After years in the wilderness, Canada’s men’s volleyball team making an impact on world stage.
It may seem like the Canadian men’s volleyball team is just another overnight success after a recent upset over powerhouse Russia.
In fact, it’s a success story seven years in the making.
And the man who built the foundation is coach Glenn Hoag, who has guided the team since 2006.
Volleyball isn’t a sport that gets a lot of attention in Canada, although that may change if the national team keeps developing and winning more.
But University of Winnipeg volleyball coach Larry McKay says outside of Canada, people know who Glenn Hoag is and they respect him. The national volleyball training centre was based in Winnipeg until it moved to Gatineau, Que., in 2009.
“In Europe, they think he’s one of the best coaches in the world,” says McKay, who adds that it’s a sentiment Hoag’s players share.

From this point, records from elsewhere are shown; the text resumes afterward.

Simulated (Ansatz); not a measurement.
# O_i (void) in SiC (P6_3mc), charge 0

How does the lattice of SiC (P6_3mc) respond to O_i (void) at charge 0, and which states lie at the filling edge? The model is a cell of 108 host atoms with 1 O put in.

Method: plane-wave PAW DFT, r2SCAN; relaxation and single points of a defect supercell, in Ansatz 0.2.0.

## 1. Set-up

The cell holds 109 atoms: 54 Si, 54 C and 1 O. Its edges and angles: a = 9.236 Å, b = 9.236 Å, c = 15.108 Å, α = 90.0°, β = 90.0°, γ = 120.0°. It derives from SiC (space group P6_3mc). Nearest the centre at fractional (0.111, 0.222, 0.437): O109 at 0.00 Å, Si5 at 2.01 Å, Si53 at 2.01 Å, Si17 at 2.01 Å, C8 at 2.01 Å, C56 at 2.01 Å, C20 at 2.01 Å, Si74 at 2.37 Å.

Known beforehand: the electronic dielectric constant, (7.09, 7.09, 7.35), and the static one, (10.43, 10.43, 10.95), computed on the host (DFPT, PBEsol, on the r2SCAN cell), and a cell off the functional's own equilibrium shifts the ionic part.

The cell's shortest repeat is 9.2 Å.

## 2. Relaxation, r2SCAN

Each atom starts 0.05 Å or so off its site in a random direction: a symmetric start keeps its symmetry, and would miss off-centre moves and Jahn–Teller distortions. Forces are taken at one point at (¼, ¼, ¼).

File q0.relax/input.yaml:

“He’s a guy that’s incredibly passionate about what he’s doing,” says attacker Justin Duff of Winnipeg.
On the team four years, he also played for Hoag when he coached professionally in Turkey.
“I’ve not seen a lot of people that care as much about their job and what they’re doing as he does.”
A key to Hoag’s plan to revitalize the national team was re-establishing the national training centre, after a decade when university players moved directly to international play.
Duff says that alone is huge. It gives Canada’s players the training they need to cope with teams from countries where you can turn pro at 17 or 18 and play full-time.
“The full-time centre helps us catch up. It gives us a full year of training physically and with basic skills of volleyball and advance tactics.”
Duff points to Rudy Verhoeff. The Calgary native had just finished university and never played pro, yet he was a huge contributor to their recent success in the FIVB World League thanks to the national centre.
But the rest of the story comes from what Hoag learned through years playing and coaching professionally in Europe – the way to succeed is basically to sweat the details.
“Establish systems and get the players to (understand) these are their references,” he says. “By establishing these systems, I established a training philosophy around (them).”
He knew it wouldn’t create a winner overnight but it seems to be paying off now.
The team’s latest triumph is their win over Russia at the recent World League final tournament in Mar del Plata, Argentina. The win helped boost Canada seven spots to 11th in the world rankings, with Russia still at No. 2, behind Brazil.
Although Canada ended up losing to Brazil (and Russia bounced back to win the title), 2013 saw Canada’s best performance ever in World League play with a record of 9-3, the latest sign a program that languished for a decade is picking up steam.
“What I’ve been able to do is trap some teams because they think they’re so good,” Hoag says of his upstart Canadians. “We’ll do it with patience. We’ll do it with the qualities we want to develop.”
Not that winning is the only measure of success. It’s probably not even high on Hoag’s list (although he admits it is very nice).
He says he’s been able to see progress in other ways as the team develops.
“Are they better receivers, better attackers? Is the group performing better in certain areas?” he says. “Winning is really important and we all like to do it but, if you don’t develop the means to win.”
Hoag has spent most of his life playing or coaching volleyball. As a player, he’s already been inducted into the Quebec Volleyball Hall of Fame.
He played on the national team from 1981 to 1986 and on the 1984 Olympic team that finished fourth (Canada’s best to date).
He helped Canada win silver at the 2003 World University Games and gold at the 1984 Commonwealth volleyball championships.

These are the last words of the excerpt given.